Throughout this book, we adhere to the following notational conventions. Note that some of these symbols are placeholders, while others refer to specific objects. As a general rule of thumb, the indefinite article “a” indicates that the symbol is a placeholder and that similarly formatted symbols can denote other objects of the same type. For example, “\(x\): a scalar” means that lowercased letters generally represent scalar values.

Numerical Objects

  • \(x\): a scalar

  • \(\mathbf{x}\): a vector

  • \(\mathbf{X}\): a matrix

  • \(\mathsf{X}\): a general tensor

  • \(\mathbf{I}\): an identity matrix—square, with \(1\) on all diagonal entries and \(0\) on all off-diagonals

  • \(x_i\), \([\mathbf{x}]_i\): the \(i^\mathrm{th}\) element of vector \(\mathbf{x}\)

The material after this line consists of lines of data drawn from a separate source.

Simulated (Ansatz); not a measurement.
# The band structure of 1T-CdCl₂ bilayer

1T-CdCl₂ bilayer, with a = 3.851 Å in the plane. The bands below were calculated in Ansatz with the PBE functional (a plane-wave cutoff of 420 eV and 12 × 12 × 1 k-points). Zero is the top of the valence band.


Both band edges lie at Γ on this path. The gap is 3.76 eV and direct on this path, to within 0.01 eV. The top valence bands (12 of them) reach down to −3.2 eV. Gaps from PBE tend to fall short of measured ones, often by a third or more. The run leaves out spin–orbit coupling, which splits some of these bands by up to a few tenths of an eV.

  • \(x_{ij}\), \(x_{i,j}\),\([\mathbf{X}]_{ij}\), \([\mathbf{X}]_{i,j}\): the element of matrix \(\mathbf{X}\) at row \(i\) and column \(j\).

Set Theory

  • \(\mathcal{X}\): a set

  • \(\mathbb{Z}\): the set of integers

  • \(\mathbb{Z}^+\): the set of positive integers

  • \(\mathbb{R}\): the set of real numbers

  • \(\mathbb{R}^n\): the set of \(n\)-dimensional vectors of real numbers

  • \(\mathbb{R}^{a\times b}\): The set of matrices of real numbers with \(a\) rows and \(b\) columns

  • \(|\mathcal{X}|\): cardinality (number of elements) of set \(\mathcal{X}\)

  • \(\mathcal{A}\cup\mathcal{B}\): union of sets \(\mathcal{A}\) and \(\mathcal{B}\)

  • \(\mathcal{A}\cap\mathcal{B}\): intersection of sets \(\mathcal{A}\) and \(\mathcal{B}\)

  • \(\mathcal{A}\setminus\mathcal{B}\): set subtraction of \(\mathcal{B}\) from \(\mathcal{A}\) (contains only those elements of \(\mathcal{A}\) that do not belong to \(\mathcal{B}\))

Functions and Operators

  • \(f(\cdot)\): a function

  • \(\log(\cdot)\): the natural logarithm (base \(e\))

  • \(\log_2(\cdot)\): logarithm with base \(2\)

  • \(\exp(\cdot)\): the exponential function

  • \(\mathbf{1}(\cdot)\): the indicator function, evaluates to \(1\) if the boolean argument is true and \(0\) otherwise

  • \(\mathbf{1}_{\mathcal{X}}(z)\): the set-membership indicator function, evaluates to \(1\) if the element \(z\) belongs to the set \(\mathcal{X}\) and \(0\) otherwise

  • \(\mathbf{(\cdot)}^\top\): transpose of a vector or a matrix

  • \(\mathbf{X}^{-1}\): inverse of matrix \(\mathbf{X}\)

  • \(\odot\): Hadamard (elementwise) product

  • \([\cdot, \cdot]\): concatenation

  • \(\|\cdot\|_p\): \(L_p\) norm

  • \(\|\cdot\|\): \(L_2\) norm

  • \(\langle \mathbf{x}, \mathbf{y} \rangle\): dot product of vectors \(\mathbf{x}\) and \(\mathbf{y}\)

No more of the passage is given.